The politicians and press of developed nations may have qualms about the growing power of sovereign wealth funds and state-backed vehicles from emerging markets in international finance. But the world of alternative investing has no such concerns.
Three of the largest US private equity groups have held talks with China’s Social Security Fund about selling a minority stake. Blackstone cosied up to the Chinese before its float while Carlyle already has the Mubadala arm of the Abu Dhabi government on board as an investor. Apollo Management locked in its valuation with a deal with a different government arm in Abu Dhabi.
And now Och-Ziff Capital Management has agreed to sell a 9.9 per cent stake in itself to Dubai International Capital for about $1.25bn when the US hedge fund completes its planned flotation.

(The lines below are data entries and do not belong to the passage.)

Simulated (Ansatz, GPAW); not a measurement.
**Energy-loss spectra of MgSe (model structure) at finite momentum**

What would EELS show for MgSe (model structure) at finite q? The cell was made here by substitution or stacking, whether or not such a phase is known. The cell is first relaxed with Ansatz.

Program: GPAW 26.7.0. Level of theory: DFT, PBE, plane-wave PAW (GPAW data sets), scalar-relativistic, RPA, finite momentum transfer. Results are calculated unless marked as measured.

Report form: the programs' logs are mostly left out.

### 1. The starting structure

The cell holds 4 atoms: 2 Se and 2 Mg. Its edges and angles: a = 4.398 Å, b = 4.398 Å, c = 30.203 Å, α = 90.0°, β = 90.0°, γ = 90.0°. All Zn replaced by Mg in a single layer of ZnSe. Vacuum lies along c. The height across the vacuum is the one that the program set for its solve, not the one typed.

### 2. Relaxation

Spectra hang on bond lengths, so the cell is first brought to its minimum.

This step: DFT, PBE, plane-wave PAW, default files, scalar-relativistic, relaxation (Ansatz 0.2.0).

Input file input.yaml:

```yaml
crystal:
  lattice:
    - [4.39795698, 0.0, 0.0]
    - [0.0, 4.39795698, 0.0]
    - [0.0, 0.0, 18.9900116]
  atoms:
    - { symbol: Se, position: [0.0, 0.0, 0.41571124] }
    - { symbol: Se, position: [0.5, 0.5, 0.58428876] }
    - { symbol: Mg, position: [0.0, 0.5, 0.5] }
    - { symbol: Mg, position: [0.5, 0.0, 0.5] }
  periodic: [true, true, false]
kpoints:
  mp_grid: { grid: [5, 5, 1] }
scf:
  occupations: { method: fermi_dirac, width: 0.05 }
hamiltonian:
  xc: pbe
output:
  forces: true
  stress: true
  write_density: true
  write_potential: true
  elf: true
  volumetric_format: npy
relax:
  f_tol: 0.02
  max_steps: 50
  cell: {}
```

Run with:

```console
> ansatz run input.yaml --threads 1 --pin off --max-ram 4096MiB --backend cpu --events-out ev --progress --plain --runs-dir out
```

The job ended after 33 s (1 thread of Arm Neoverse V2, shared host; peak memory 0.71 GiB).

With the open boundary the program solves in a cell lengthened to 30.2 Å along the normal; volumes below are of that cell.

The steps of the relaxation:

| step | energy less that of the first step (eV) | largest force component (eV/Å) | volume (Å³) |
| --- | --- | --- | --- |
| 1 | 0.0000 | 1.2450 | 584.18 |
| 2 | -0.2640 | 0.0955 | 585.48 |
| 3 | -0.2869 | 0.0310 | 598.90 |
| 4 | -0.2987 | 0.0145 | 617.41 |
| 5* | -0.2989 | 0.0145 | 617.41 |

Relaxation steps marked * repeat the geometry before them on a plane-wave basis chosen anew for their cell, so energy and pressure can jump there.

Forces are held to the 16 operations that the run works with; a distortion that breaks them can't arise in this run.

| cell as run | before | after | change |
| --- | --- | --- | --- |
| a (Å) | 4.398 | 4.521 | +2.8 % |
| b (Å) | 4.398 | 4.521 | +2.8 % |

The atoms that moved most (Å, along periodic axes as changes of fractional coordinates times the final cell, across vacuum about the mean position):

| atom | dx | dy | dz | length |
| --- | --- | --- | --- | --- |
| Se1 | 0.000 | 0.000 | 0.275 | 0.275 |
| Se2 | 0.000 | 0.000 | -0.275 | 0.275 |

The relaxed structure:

The deal, through which DIC will take 31.8m shares in Och-Ziff, comes after a credit-induced squeeze on the fund’s proposed valuation as part of its IPO.
Of course, its not just the alternates getting in on this act. Bear Stearns has drafted in Citic as a prop while Barclays turned to both Chinese and Singaporean friends to help out with its bid for ABN – a move that proved unsuccessful.
Some might wish for more transparency – but weight of money and willingness to move fast seems to be holding ample sway for financial leaders in the west.
As we’ve said before – finance is flat.